We bought a Casita 17 LD as an upgrade to our teardrop because we were tired of having to do so much outside in bad weather. Plus we could tow it with our Tacoma and we aren't willing to go to a bigger truck. And fiberglass trailers are just so darned cool!

We love the comfort of having a bit more space without it being overwhelming to tow, and don't feel the need or desire for anything larger. We love having a full bathroom and kitchen indoors. But we aren't sure it is a good match.

The learning curve from the simple teardrop to the fully equipped Casita is huge and it seems that small errors have large consequences. We blew out the city water intake because we didn't know you need to moderate the pressure. We blew out our battery because we forgot to switch the fridge from DC to propane during a lunch stop...spent our whole vacation without hookups, therefore no running water or lights. We've bent the weight distribution hitch hinges because we didn't know that 4 chains is unacceptable, needs to be at least 5. I dodged a bullet when I ran both the fridge and the AC plugged in to 110. OK, so we're learning all these things that won't happen again, but...
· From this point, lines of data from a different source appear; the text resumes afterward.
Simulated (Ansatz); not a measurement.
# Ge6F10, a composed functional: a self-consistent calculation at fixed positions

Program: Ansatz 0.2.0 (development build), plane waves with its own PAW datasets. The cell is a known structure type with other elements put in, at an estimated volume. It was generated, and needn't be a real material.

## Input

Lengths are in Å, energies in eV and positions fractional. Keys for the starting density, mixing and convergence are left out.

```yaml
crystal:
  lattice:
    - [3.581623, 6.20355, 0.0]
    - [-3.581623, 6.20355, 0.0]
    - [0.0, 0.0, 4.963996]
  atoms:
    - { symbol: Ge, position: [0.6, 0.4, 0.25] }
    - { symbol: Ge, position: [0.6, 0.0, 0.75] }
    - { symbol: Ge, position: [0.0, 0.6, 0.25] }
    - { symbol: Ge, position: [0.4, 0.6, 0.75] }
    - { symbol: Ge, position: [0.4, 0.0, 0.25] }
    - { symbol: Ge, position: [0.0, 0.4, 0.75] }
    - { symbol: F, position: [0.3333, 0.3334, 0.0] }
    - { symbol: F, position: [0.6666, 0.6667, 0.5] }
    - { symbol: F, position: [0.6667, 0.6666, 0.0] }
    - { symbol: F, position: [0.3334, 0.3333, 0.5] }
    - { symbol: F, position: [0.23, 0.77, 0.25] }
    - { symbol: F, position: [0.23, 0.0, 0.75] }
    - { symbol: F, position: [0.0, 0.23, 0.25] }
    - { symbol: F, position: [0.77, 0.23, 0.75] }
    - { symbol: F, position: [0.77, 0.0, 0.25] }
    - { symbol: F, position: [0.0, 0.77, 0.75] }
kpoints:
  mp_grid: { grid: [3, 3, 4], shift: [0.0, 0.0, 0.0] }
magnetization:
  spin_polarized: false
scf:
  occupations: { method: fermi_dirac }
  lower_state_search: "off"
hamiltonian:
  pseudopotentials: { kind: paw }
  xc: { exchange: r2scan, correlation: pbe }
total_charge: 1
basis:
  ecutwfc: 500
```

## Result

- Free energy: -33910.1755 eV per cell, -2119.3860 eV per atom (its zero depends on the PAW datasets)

Also, we find we are driving past places that would be fun to stop but we choose not to because of the hassle of finding parking. Plus, we live in central OR where the season is very short. It's only mid September and we're already dipping below freezing at night and feel we need to winterize soon.

We're coming to the conclusion that we may really be van people and are thinking of buying a tall van and converting it ourselves into a functional and simple rig we can park in a regular parking spot. Also, we really like to tour more than we like to camp, so not towing sounds good. But it's a big decision, as we'll also need to sell one of our cars to swing it financially. Round and round our brains go!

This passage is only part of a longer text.